I have a pair of Cerwin Vega V-12F speakers and my receiver at the moment cannot play them to their best quality, and I was wondering what I should buy to power these speakers. I don't want to spend a whole lot, just looking for something that is enough to play these big guys. I'm not really familiar with how much power these speakers take in, because I got them for free from a relative. I know that they work, and my receiver right now can't hand them. Any help is appreciated! Thanks.
If you had done a search, you would have found that these speakers can handle from 10-300 watts, and have performed very well with a 100 watt amplifier.

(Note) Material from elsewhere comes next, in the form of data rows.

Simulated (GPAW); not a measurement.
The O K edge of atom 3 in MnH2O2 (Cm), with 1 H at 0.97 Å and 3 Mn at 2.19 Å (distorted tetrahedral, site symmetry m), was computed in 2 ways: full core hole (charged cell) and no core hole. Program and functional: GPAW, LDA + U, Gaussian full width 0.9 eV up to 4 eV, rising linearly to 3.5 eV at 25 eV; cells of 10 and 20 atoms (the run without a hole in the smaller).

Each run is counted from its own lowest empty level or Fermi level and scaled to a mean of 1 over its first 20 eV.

Yes I did my research, and I have both a 110 and a 175 watt amplifier and neither can make the two speakers sound nearly as great as my uncles 900 watt amplifier. I know I don't need 900 watts, but I was just wondering what would work well. Thanks.
Let me get this straight, your uncle had a 900 watt amplifier powering a pair of speakers with a maximum wattage rating of 300 watts?
Its hard to help when you don't answer the questions asked. Stating the wattage doesn't help, brand and models do. What was your uncle using that made these speakers sing? What are you using? Eight years ago, when these speakers came out, manufactureers lied about true wattage on their amps under normal conditions. It doesn't take a lot of wattage to make a speaker sound great, just a good quality amp and processor. And of course the speakers need to be good.
Do your uncle's speakers sound better because he can crank them to a higher volume without the distortion you get when you do it?
Different manufacturers use different schemes to rate the power of their amplifiers. That's probably the reason for the request for the brand and model number of your amplifier. For example, a couple years back Denon took to rating their amplifiers' power at 6 ohms instead of 8 ohms. You get a larger number of watts when you do that, so it makes it look like they have more powerful amplifiers when in reality they don't!
Another thing that effects how speakers sound is their placement within a room, and the acoustics of the room. If your uncle has a room with better acoustics, and he's placed the speakers well, then that could be at least part of the reason why they sound better.
I know someone who bought a Bose 2.1 system because he thought it sounded great in the store. I was visiting him and he pointed out to me that he thought they'd sounded a lot better in the store. The next day when he was out of the house I did some experimenting with speaker placement and managed to get them to sound a lot better just by moving them a few feet. I was of course limited by his room layout. I didn't want to wear out my welcome by rearranging the furniture, too! The next day he moved the speakers back to their original location. I didn't say a word.
As far as I'm concerned, furniture placement comes in second place. Speaker placement comes first. In other words, I'll rearrange the entire furniture layout to get better room acoustics, WAF permitting.